Now, not all of those people are interviewed for the book, but it shows you the wide breadth of achievement the juniors going through the program have gone on to. And the ideas and entrepreneurial tips don't all stem from the program or its alumni. Farrell debunks the popular myths that exist around entrepreneurship today, including why it's not necessary to get a Master in Business Administration to start your own business. Discussing why it's probably better to save your $100,000 and avoid the “MBA factories around the world,” Farrell writes:
Despite all the myths, the truth is that entrepreneurs are us, and other “normal folks” like us. And the things they, and you, will have to do as entrepreneurs are not so strange and complicated after all. In fact, creating and building a company might be sounding more and more like—a lot of common sense.
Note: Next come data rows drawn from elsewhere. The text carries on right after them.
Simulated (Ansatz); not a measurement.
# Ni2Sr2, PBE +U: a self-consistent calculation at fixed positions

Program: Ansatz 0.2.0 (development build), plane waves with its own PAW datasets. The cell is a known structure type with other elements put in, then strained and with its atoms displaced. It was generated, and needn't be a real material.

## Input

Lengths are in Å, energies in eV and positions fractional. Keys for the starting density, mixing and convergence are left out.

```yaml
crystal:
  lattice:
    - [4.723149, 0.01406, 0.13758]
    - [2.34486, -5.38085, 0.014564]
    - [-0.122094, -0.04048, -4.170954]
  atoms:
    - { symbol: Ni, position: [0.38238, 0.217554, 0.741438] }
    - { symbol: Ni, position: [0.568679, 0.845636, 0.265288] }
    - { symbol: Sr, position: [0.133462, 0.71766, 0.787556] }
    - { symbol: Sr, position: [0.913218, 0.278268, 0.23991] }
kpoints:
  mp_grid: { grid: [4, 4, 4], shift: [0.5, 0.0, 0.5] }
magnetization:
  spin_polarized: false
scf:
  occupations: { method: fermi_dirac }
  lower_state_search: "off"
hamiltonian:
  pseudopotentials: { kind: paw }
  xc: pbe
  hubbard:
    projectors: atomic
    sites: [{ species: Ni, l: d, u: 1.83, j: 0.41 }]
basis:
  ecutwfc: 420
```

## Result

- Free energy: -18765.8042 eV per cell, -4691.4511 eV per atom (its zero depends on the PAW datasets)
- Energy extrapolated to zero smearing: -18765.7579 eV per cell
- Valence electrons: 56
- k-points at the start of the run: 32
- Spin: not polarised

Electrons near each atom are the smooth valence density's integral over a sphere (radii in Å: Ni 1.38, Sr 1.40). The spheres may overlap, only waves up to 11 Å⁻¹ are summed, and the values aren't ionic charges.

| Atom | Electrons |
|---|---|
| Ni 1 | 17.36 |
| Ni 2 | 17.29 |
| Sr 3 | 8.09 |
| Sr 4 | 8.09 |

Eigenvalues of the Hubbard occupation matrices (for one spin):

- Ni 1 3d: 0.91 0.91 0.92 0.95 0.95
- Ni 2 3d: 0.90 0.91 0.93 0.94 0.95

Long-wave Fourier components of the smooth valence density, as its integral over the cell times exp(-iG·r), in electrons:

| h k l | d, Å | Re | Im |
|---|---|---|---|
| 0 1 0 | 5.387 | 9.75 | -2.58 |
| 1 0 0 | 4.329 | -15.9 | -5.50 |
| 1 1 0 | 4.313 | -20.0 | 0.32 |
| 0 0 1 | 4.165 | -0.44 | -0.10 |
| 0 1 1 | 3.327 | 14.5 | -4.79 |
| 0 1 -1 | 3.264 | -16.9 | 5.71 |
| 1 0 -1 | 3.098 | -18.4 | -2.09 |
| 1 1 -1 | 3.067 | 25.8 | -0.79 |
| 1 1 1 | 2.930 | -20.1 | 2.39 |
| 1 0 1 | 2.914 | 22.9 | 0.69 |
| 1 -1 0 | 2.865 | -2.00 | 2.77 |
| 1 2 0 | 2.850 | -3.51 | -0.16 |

He also explains some of the bedrock principles of entrepreneurship, statistics on the "Life Cycle of Organizations," and gives a very nice overview of business history in many places. Explaining how the stock options popularized by Silicon Valley's tech startups are not a new idea, he traces employee stock ownership back to 1909, and William Lever's announcement of the Lever Co-Partnership Trust, and how it has managed to stay successful more than a century later:
In 1900, Lever Brothers was the largest company in the world. Today, Unilever* is ranked fifty-sixth in worldwide marker value and forty-first on Fortune's Most Admired Companies list. … It must be doing something right after all these decades. And most people who have researched the company, including yours truly, agree that the single most important reason for its astounding long-term record is that Unilever has always been, and continues to be, an absolutely great company to work for.
*Unilever was formed in 1929 through the merger of Lever Brothers and several smaller Dutch companies. It operates today as a Dutch/UK group, with headquarters in both countries.
And, just as Unilever has managed to adapt and evolve over the past century, so has Junior Achievement. Asheesh Advani, CEO of JA Worldwide, writes in his Foreward to the book:
One of JA's achievements of which I am most proud is the number of young women across the globe who start businesses as a result of JA. Whereas early generations of JA students were primarily male, we now see roughly equal numbers of young men and women participating in our programs all over the world. Last year, at the INJAZ Young Entrepreneurs Competition (JA's Company of the Year in the Middle East and North Africa), over 50 percent of competitors were female!
I get a bit jaded on the lionization of entrepreneurs today, which too often makes mouses out of employees. But Farrell avoids the latter trap, while explaining why an entrepreneurial attitude and approach to one's career is an important trait in today's rapidly changing world and workplace—regardless of your position. There are also some wonderful little surprises, like how Farrell was smuggled out of Iran during the Iranian Revolution of 1979 "with the brave help of Air France personnel," and what that has to do with his admiration, all these years later, for the life and business career of Ross Perot.
There is so much to like about, and learn from, in this book marking the centennial of Junior Achievement.
We have 20 copies available.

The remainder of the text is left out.